Stockholm (NordSIP) – While sustainable fixed income markets provide easy ways to quantify the financial sector’s ability to channel funding to ESG projects, issuance amounts, interest rates and greeniums do not provide a complete picture of what is going on. Between the efforts of the borrowers and the funds of the investors, the banks that operate as dealers in this market can often be forgotten.
To overcome this gap in coverage, the Anthropocene Fixed Income Institute (AFII) provides regular league tables based on net fee intake from green versus fossil bond and loan syndications. According to the AFII’s most recent report, a previously observed trend remains in place: French banks top the net green/fossil dealer charts while Japanese and regional North American ones sit at the bottom (Figure 1).
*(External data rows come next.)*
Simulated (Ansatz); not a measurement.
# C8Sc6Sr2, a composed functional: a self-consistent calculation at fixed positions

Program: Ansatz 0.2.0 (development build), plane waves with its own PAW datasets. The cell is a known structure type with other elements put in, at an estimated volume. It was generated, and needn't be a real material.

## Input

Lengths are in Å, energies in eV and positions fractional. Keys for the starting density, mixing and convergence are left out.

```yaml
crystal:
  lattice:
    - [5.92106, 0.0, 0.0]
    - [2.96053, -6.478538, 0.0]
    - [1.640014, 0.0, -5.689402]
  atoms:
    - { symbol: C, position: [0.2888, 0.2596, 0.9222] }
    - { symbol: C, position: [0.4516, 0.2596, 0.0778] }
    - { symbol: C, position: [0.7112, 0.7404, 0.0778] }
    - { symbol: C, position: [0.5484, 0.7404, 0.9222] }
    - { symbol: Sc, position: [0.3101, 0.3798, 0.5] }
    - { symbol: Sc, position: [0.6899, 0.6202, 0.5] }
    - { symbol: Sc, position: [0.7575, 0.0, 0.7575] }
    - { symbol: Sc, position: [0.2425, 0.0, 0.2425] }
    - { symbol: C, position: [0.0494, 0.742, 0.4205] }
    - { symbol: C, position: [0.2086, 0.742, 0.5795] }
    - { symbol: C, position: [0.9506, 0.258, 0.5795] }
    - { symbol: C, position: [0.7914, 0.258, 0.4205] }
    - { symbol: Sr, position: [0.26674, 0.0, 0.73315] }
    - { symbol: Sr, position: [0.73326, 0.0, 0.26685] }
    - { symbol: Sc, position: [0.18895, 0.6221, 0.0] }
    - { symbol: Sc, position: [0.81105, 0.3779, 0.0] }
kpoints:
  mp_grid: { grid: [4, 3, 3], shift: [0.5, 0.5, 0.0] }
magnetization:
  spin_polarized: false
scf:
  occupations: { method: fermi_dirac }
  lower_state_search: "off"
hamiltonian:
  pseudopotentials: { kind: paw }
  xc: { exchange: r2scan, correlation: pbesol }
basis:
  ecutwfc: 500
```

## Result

The latest report singles out the progress of leaders and laggards since the previous quarter. “We see HSBC climbing the ladder to enter the top three at the same time as RBC firms up its place as a top fossil funding activity player, indeed the only bank that has been in creasing its intake of fees from fossil funding relative to energy transition activities. Goldman seems to be on a pretty consistent climb (or shall we say by jet propulsion to do that cephalopod comparison?) upwards, and – although dropping a bit this time around the trend for SMBC remains upwards, not least in the context of the high-fossil performance of local competitors Mizuho and MUFG.”
Structural Incentives
According to Ulf Erlandsson, Founder and CEO of the AFII, these dynamics are not mysterious. The status of Japan as a laggard is the result of structural economic conditions. “Japan has a very fossil-fuel dependent economy. Japanese banks are engaged in a lot of financing transactions of overseas fossil project, including fossil gas in Australia, coal plants in ASEAN, among others. Regional North American players are doing lots of transactions for local energy companies, such as oil sands and pipelines in Canada and shale gas in the US. But still, we can see differentiation among regional players,” Erlandsson continues.
The power of economic conditions is also visible in the present macroeconomic conditions and their effect on the whole market. The ongoing energy price hikes caused by the energy embargoes associated with Russia’s invasion of Ukraine have created windfall profits in the fossil fuel energy sectors. As a result, there has been less of an incentive for these institutions to issue debt and for intermediaries to help them come to the market. According to AFII data, fees for the lead banks in 2022 so far have fallen to US$1.2 billion from US$2 billion in 2020. “There’s been quite a reduction in fees from that type of issuance,” Erlandsson says.
Regulating for Leaders
The success of French banks seems to be driven by regulatory incentives. “French banks generate a lot of revenue from green bonds. In absolute terms, they are generating more revenue from those instruments than some of the largest banks, three times their size. I think France’s Regulation 173 has a big role to play in this,” Erlandsson argues.
The regulation, introduced in 2016, requires insurers, pension funds, asset managers and other institutional investors, but not banks, to report annually their climate-related exposure and climate change mitigation policy. Erlandsson’s view is supported by a Banque de France analysis, which finds “that investors subject to the new disclosure requirements curtailed their financing of fossil energy companies by some 40% compared to investors in the control group.” Transparency seems to have done its duty.
The power of such an approach creates hope that tools such as the league tables published by the AFII could help export France’s experience abroad. “We are working with a few stakeholder that have started implementing variations of this league table. We expect counterparty selection mechanisms based on ESG criteria like these lists to grow in importance. It is a quite straightforward and impactful way to add weight to one’s climate/ESG strategy,” Erlandsson concludes.